The Bravest Woman in America by Marissa Moss, illustrated by Andrea U’Ren
Ida Lewis loved the sea, from the crash of the waves to the bite of the ocean air. When her father got a job as a lighthouse keeper, she was thrilled. He had to cross back and forth twice a day to check the light, and he took Ida with him, teaching her how to row. He also taught her to care for the lamp and how to rescue people without capsizing herself. When Ida turned 15, her family moved out to live next to the lighthouse. Ida dreamed of becoming the keeper herself one day. That day came early when her father got ill and could no longer care for the lighthouse. So Ida helped more and more. Though she had never rescued anyone, she rowed out to save some boys in a sailboat that capsized. It took all of her determination and strength to save them, but she did.
This book works on so many levels. It is a true story about a real hero who defied what society expected of her and became what she dreamed of. Additionally, it is the story of a girl who was strong, brave and amazing. A girl who relied on her own strength and wits to save others rather than to be rescued herself. Beautiful.
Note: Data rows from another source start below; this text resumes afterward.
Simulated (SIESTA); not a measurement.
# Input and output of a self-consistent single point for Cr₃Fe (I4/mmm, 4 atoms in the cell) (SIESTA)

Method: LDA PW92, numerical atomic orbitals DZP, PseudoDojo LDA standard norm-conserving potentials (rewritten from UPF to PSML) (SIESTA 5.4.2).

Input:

Moss writes the story with drama and action, yet is never heavy handed. She builds up to the accident nicely, showing it happen and then building to the climax of the rescue. This is an rescue story that will have readers cheering.
U’Ren’s art is done in watercolor, ink and acrylic. The colors are deep and lovely, from the changing colors of the sky to the blues and greens of the water that change with the storm. Ida Lewis is always shown as a young lady, never masculinized at all. It adds to the charm and drama of the story.
Highly recommended, this is a great book choice for women’s history units or for any child to learn that girls are heroes too. Appropriate for ages 5-8.
Reviewed from copy received from Tricycle Press.